Steve Roger's ideals have always matched their times—so in the 1950s, he became the
“Commie Smasher.”
In a scene from Marvel's latest film Captain America: The Winter Soldier, S.H.I.E.L.D.
director Nick Fury (Samuel L. Jackson) reveals a radical new defense plan that will
allow agents to neutralize “a lot of threats before they even happen.”Captain America's
alter ego Steve Rogers retorts, “I thought the punishment usually came after
the crime.”
Now that the Captain America character displays these kinds of anti-“thought
police” attitudes on the big screen, it's probably difficult to imagine Cap was once a
witch-hunting, anti-communist crusader in the tradition of Joseph Mc Carthy. But
for a brief time in the 1950s, that's exactly what he was.

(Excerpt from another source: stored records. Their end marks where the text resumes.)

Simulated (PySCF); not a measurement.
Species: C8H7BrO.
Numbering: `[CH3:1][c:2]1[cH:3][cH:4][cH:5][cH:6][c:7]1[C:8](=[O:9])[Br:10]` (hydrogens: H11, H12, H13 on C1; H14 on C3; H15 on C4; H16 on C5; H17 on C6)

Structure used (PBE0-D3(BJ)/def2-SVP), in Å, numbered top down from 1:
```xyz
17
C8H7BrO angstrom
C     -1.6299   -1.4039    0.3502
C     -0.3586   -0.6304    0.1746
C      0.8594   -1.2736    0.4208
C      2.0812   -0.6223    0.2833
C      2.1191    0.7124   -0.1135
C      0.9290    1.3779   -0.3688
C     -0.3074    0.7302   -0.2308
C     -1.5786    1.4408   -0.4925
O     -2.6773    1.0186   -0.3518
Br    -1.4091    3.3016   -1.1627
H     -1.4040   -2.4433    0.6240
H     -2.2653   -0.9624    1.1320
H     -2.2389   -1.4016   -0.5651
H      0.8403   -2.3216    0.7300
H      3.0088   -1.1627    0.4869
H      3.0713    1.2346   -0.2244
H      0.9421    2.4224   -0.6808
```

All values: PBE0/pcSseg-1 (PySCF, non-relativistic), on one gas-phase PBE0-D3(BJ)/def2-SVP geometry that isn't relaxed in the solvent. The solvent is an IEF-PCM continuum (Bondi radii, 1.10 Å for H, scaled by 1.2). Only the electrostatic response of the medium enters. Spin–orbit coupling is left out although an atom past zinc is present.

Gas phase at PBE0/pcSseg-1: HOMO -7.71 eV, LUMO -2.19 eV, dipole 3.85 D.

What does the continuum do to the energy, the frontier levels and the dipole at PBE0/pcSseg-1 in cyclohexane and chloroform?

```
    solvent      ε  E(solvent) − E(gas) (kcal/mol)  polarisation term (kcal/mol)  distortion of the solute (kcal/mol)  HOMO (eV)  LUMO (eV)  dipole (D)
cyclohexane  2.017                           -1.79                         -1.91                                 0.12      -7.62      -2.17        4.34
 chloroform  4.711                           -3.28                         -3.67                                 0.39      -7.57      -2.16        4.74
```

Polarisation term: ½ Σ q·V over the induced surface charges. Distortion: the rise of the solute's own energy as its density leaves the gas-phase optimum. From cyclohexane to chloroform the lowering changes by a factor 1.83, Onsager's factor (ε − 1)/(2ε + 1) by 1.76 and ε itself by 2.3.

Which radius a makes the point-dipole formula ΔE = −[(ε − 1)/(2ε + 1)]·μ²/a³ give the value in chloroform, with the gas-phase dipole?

After World War II ended, the popularity of superheroes—especially patriotic
ones—began to
wane, giving way to the rise of horror and romance comics. By 1949,
Captain America comic books went from being one of
Timely Comics'—the company
name before it was
rebranded as
Atlas and eventually as Marvel—biggest sellers to
one of its weakest. [...] Almost five years later, though,
Timely (now called
Atlas)
revived Cap. For nine months—from December 1953 to September 1954—Captain
America was known as the Commie Smasher, along with his World War II sidekick,
James “Bucky” Barnes. [...]
“A lot of comics were
struggling to find distribution,” said Steve Saffel, senior
acquisitions editor at Titan Books, who worked closely with Captain America
co-creator Joe Simon on Simon's autobiography,
Joe Simon: My Life in Comics. “So
publishers had to come up with something everybody could agree upon. I think the
reason they brought back Captain America was because there he was the biggest seller
of the 1940s. All they needed was an enemy who'd
placate the government, and that's
going to be the commies.”
Fueled by mass paranoia caused by Senator Joe Mc Carthy's claims that the United
States had been infiltrated by large number of Communists, Soviet spies and sympathizers,
and the very real threat of the Cold War itself,
Atlas began publishing three
titles featuring Rogers as Captain America:
Young Men's,Men's Adventures, and
Captain
America Comics. Because, as Steve Rogers himself says in one of his commie-smashing
adventures, the Communists are “the Nazis of the 1950s.”
To explain his five-year absence in comics,
Atlas founder and editor
Martin Goodman, along with then-writer Stan Lee, decided that Rogers had retired
from the Army. But when the Red Skull—Cap's old Nazi arch-nemesis—returns, this
time as a Communist working for the Kremlin, he is forced to
don his star-spangled
uniform and
wield his mighty shield once again, along with his old sidekick, Bucky.
The Cap in
The Winter Soldier is one who, much like in Mark Waid's 2010
five-issue miniseries
Captain America: Man Out of Time, fights for what he feels is best
for the American people. “My job is to make tomorrow's world better. Always has
been. Once, long ago, I asked Bucky what
purpose Captain America served outside
of combat,” Roger says in the series. “It was a
foolish question. There'll always be
something to fight for. And I'll always be a soldier.”
The beauty of Captain America is that he is and always has been a symbol of the
American dream. But that dream
encompasses what German psychologist Erich
Fromm called the basic human dilemma, which is the conflicting desire for both security
and freedom. As a symbol, Cap will always struggle with that balance, reflecting
our own struggles to define just what being an American means.